The list of star athletes with ties to Texas is probably going to get at least one name longer in coming years. That’s the lesson that anyone who followed FIBA’s U17 World Championship over the summer, when Flower Mound High School sophomore Lauren Cox—the six-foot-four forward who’s currently the top-ranked female basketball prospect in the country—led the U.S.A. to a championship over Spain. 

Lots of people took notice of Cox—the youngest player on the team—in that game, where she nabbed twelve rebounds and set a new single-game record for Team USA with eight blocked shots. LeBron James congratulated Cox and teammate Asia Durr (the number two prospect in the country, from Atlanta) on Twitter after the game: 

Cox, #13 pictured above, remains uncommitted as to where she’ll play her college ball (though Durr, in September, declared for Louisville), but there’s a chance to get some more insight into the future star through a profile that ran this weekend in the Dallas Morning Newswhich takes readers into the start of Cox’s basketball season—coming just four days after the end of her volleyball season ended. 

Colleges are recruiting her for basketball and volleyball and she hasn’t ruled out playing both. And what if she hadn’t given up track, where she was an all-around standout, winning a national AAU high jump gold medal at age 11 and district and area discus and shot put titles as a Flower Mound freshman?

“I was actually telling my dad the other day that I miss hurdles,” she said. “I could probably run [high school track] if I wanted to, but that’s a lot on my body, already playing two sports.”

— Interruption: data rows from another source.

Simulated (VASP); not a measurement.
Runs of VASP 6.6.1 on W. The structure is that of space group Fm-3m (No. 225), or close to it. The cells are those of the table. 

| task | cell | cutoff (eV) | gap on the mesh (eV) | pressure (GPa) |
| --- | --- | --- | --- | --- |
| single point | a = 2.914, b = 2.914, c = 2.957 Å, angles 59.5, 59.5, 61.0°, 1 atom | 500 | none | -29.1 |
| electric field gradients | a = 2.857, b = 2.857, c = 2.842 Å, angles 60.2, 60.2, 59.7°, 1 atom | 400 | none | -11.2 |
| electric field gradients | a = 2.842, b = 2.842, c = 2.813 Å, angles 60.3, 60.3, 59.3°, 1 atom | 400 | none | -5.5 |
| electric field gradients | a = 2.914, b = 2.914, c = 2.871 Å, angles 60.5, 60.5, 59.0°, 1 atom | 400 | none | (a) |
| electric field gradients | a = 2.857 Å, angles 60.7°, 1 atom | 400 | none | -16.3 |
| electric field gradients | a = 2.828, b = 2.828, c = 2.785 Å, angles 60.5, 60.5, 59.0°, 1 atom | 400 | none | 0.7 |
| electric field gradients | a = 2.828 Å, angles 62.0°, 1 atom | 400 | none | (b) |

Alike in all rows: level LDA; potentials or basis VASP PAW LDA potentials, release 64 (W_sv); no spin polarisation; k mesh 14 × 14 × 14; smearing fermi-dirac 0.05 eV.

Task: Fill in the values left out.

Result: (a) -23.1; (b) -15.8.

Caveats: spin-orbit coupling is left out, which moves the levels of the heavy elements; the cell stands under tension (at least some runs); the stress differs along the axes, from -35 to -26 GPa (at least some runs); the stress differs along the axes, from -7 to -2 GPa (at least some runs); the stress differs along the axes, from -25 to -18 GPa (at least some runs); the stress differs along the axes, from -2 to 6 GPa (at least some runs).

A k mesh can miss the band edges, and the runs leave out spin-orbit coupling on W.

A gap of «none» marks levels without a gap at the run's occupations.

Cox’s parents are both former college ballplayers themselves, we learn: her dad, Dennis (who is also six-foot-four), and her mom, six-foot-two Brenda, played at Missouri’s Central Methodist University and at SMU, respectively. They’ve got four girls, including Lauren, and all of them are names that those who follow sports and athletics in Texas might be hearing for years to come: her sisters, who range in age from ten to thirteen, are all active athletes, as well. Dennis Cox told the paper that “At 5, I think most parents of girls want them dancing or in gymnastics. We just toss them into sports.” It worked out well enough for Lauren, who set a high-jump record that still stands today for the Texas Amateur Athletic Federation when she was eight years old. 

But the most interesting stuff that the Morning News unearthed involves the recruiting process for star female athletes, and how the Cox family is handling the intense interest in their daughter: 

Drawing from recruiting experiences of Lauren’s older USA Basketball teammates, the Cox family tried to contain the frenzy by limiting the field and establishing parameters.

First, Dennis gave Lauren a packet of all 351 Division I basketball schools. Lauren circled the schools she was interested in and crossed out the others. The family contacted every school to inform them of Lauren’s list of 29 schools.

Coaches were asked to call or text only during a two-hour window on weeknights, a several-hour period on weekends and never on game days.

Between Sept. 9 and 29, NCAA rules allowed for coaches to have direct contact with recruits and parents on high school campuses. The Cox family did not want any of the visits to occur on volleyball game days, which left 11 school days.

Nelson arranged for 20 coaches to come to the Flower Mound campus to visit with Cox and her parents during those 11 days, making sure there were no more than three in one day.

Through that process, Cox has pared down the list of 29 schools to seventeen, the paper reports—which still gives her a whole lot of options, and a serious decision to be made. While the family is adamant about keeping the names on that list to themselves, and refuses to offer a timetable for the decision, they do admit that it includes “the usual suspects.” 

If that means it includes the top ten programs in the country, there’s a decent chance that Cox might be staying in Texas for college: A&M, Baylor, and UT all rank at #5, #8, and #9, respectively. But wherever she ends up, Cox is part of a ongoing trend of Texas natives who are excelling in the sports world on a national level. 

CBS noted that yesterday during its broadcast of the Dolphins/Lions NFL game, where Texas-raised quarterbacks Ryan Tannehill and Matthew Stafford competed for each team.

But the list extends through just about every sport. Cox is looking to be part of a trend that includes Tannehill, Stafford, and the rest of the names on CBS’ infographic, but also, say, Phoenix Mercury center Brittney Griner (whom Cox played against at a Baylor camp when she was in eighth grade—”she was so tall and hard to shoot over,” she says), USMNT captain Clint Dempsey, NBA all-star Chris Bosh and LaMarcus Aldridge, Olympics gold medal gymnast Nastia Liukin, etc, etc. 

There’s good reason to believe that, in the years to come, Lauren Cox’s name might be among them, so it’s worth getting to know her now.